I explored the back of my closet as if it were a passage to Narnia and dug out my guitar. It still looked polished and primed for the spotlight, but when I looked in the mirror after pulling the strap over my head, I realized I did not. My 45-year-old frame didn’t look anywhere like that of a headliner, or even the local opening act.

Who was I kidding? Was I simply too old to take up the “axe” again?

I was on my way to settling into some self-pity of being past my “cool” years, when I remembered a beer commercial in the 1990s featuring one of the musicians, who inspired me to begin playing in the first place, Brian Setzer.

In this ad, Setzer shared the stage with a retro-looking grandma matching his style, note for note. I realized there were—and are—plenty of women age fortysomething and older who are still considered masters in their field. As a matter of fact, there are sixty-, seventy-, and eightysomethings out there, as well.

Here are four women in over 60—plus one “youngster” in her 50s—who have remained celebrated guitar forces in everything from classical to punk:

Cordell Jackson, Rockabilly:

Sister Rosetta Tharpe, Cordell Jackson and Charo...don't call them "old ladies."

Sister Rosetta Tharpe, Cordell Jackson and Charo…don’t call them “old ladies.”

The aforementioned “old lady” in the Brian Setzer video, Jackson was in her 70s when she filmed this commercial. She was discovered by a whole new generation of rockabilly fans, for the high-speed riffs and sassy attitude. She had already broken ground for women in the music industry long before that, however, as she was the first woman recording engineer in America. She also founded her own Memphis-based record label, Moon Record, which she ran until her death in 2004.

It wasn’t until 1989 that she released her first music video, leading to all types of appearances from MTV to Late Night With David Letterman. She even landed a bit part in the 1992 comedy, The Gun in Betty Lou’s Handbag.
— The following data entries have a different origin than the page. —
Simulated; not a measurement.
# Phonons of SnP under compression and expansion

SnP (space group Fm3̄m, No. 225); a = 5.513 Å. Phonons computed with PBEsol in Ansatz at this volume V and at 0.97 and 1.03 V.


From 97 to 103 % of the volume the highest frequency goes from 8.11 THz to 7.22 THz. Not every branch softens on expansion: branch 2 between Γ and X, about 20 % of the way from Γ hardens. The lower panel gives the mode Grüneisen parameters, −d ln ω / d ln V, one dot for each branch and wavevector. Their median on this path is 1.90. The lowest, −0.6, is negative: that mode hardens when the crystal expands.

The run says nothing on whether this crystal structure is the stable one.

Sister Rosetta Tharpe, Blues/Gospel:
Tharpe has made several critics’ lists of best women guitarists of all time, as well as best guitarists—men or women. Born in 1915, she picked up the guitar at age six, and dabbled in everything from blues to jazz, to swing, soul, gospel, and early rock and roll. Her club and theater shows helped spearhead the pop-influenced gospel music genre.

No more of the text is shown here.